It’s been six years since the Pac-12 had a team make the College Football Playoff, but that may finally change in 2023. It’s too bad for the dissolving conference that it didn’t come sooner.
If you’re a college football fan, you’re well aware of the Pac-12’s struggles on the gridiron in recent years. The league has been known more for how quickly all of its teams can be written off for playoff contention than for boasting legitimate national title contenders deep into November. Pac-12 men’s basketball has been similarly mediocre, though it’s at least had a few moments in the sun, such as during the 2021 NCAA tournament.

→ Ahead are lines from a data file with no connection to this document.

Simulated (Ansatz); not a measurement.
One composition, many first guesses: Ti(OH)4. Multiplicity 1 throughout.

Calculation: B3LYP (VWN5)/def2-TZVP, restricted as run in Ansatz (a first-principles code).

When your revenue-generating sports aren’t successful nationally, it has repercussions for everyone. Arguably the main reason the conference fell apart—why 10 of its 12 schools fled, even at a reduced share of revenue—was because it couldn’t agree on a new media rights deal. With its current deal set to expire in 2024, the league was the only one in the Power Five without a long-term contract.
If the Pac-12 had greater recent success on the football field and basketball court, its media rights would’ve been more attractive—and maybe we wouldn’t be in this situation now, with a 108-year-old conference down to two schools. And with the CFP expanding from four teams to 12 next season, the Pac-12 would have had easier access—which means more money. Alas, just as the league is finally getting itself together in college sports’ cash king, its members will soon be going separate ways.
In football, Friday’s Pac-12 championship will feature two top-six teams, Oregon vs. Washington, with a potential playoff berth on the line for both. Next year, they’ll both be in the Big Ten. In men’s basketball, Big 12-bound Arizona is the nation’s current No. 2 team, with a road win already over Duke. While there’s a long way to go, wouldn’t it be peak irony if the Pac-12’s 26-year national title drought in men’s hoops ends in this of all years?
It’s not just the revenue sports that are showing off. The Pac-12 is home to half of the top eight teams in the women’s basketball AP poll; next year, that quartet (UCLA, Stanford, USC, Colorado) will be in three different conferences. The league has long been home to elites in certain sports, whose programs are now facing plenty of uncertainty as they get shuffled around the country in a football-driven world.
Take women’s soccer, where powers UCLA and Stanford are both winners of multiple national titles and regularly produce NWSL players. Or swimming and diving, where Pac-12 schools have been home to Olympic gold medalists such as Katie Ledecky, Ryan Murphy, Missy Franklin and Simone Manuel. The Pac-12 was represented by 321 past, present and future students and current coaches at the 2020 Tokyo Olympics, winning 108 individual medals across 18 sports. Both numbers were the most of any college conference.
As the Pac-12 gets ready to become the Pac-2, at least the conference can say it’s going out strong. But if it wins a title in football or men’s basketball, it will just open up more questions around what could’ve been. Regardless, there’s no stopping the latest round of radical realignment now. The Pac-12’s run was too little, too late. And too soon, the Pac-12 will be history.